We now need to make a decision about whether Roman Histories are European or African, ideally we'd like them to be somewhere between the two, but we can't place them there in the Dewey Decimal system because between Europe and Africa is Asia, which has less to do with the Roman Empire than either Europe or Africa. Of course the fact that we've used a map provides a clue as to what to do next. Libraries are actually laid out on floors, so what if we were to use the spatial lay out to organise the sujbects of the books in two dimensions. Books on Geography could be laid out according to where in the world they are referring to.
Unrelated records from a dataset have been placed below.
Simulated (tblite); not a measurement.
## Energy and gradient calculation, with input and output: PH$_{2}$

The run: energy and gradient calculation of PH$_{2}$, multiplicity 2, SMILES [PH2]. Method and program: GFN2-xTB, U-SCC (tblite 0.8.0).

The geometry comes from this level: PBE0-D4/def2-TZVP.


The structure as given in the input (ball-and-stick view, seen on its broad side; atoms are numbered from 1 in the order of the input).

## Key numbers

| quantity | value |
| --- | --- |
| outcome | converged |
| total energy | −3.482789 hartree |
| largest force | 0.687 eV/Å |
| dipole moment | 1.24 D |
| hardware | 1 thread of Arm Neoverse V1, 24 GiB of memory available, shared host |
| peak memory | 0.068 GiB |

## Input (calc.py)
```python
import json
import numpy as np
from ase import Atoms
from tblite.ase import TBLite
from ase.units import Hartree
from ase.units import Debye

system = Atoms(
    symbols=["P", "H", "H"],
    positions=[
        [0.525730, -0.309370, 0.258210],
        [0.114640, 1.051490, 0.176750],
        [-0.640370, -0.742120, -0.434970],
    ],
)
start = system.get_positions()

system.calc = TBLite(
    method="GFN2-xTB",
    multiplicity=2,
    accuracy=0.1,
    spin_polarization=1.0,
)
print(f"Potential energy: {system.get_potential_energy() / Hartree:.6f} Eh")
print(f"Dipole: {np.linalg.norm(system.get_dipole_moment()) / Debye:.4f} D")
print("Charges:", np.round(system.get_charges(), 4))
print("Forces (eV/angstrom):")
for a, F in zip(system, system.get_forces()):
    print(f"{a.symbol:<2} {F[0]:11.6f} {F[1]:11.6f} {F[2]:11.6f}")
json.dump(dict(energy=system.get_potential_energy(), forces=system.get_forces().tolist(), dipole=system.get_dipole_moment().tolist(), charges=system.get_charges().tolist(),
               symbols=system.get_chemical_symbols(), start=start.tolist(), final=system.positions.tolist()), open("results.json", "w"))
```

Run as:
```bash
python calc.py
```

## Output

Such complexities are very hard to encapsulate in one number, but inspired by the map examples we can start considering how we might lay out films in two dimensions. Similarly, we can consider laying out a map of people's interests. If the two maps correspond to one another, the map of people could reflect where they might want to live in 'subject space'. We can think of representing people's tastes as where they might best like to sit in the library to access easily the books they are most interested in.

Inner Products for Representing Similarity

Ideas like the above are good for gaining intuitions about what we might want, but the one of the skills of data science is representing those ideas mathematically. Mathematical abstraction of a problem is one of the key ways in which we've been able to progress as a society. Understanding planetary motions, as well as those of the smallest molecule (to quote Laplace's Philosophical Essay on Probabilities) needed to be done mathematically. The right mathematical model in machine learning can be slightly more elusive, because constructing it is a two stage process.

  1. We have to determine the right intuition for the system we want to represent. Notions such as 'subject' and 'interest' are not mathematically well defined, and even when we create a new interpretation of what they might mean, each interpretation may have its own weaknesses.

  2. Once we have our interpretation we can attempt to mathematically formalize it. In our library interpretation, that's what we need to do next.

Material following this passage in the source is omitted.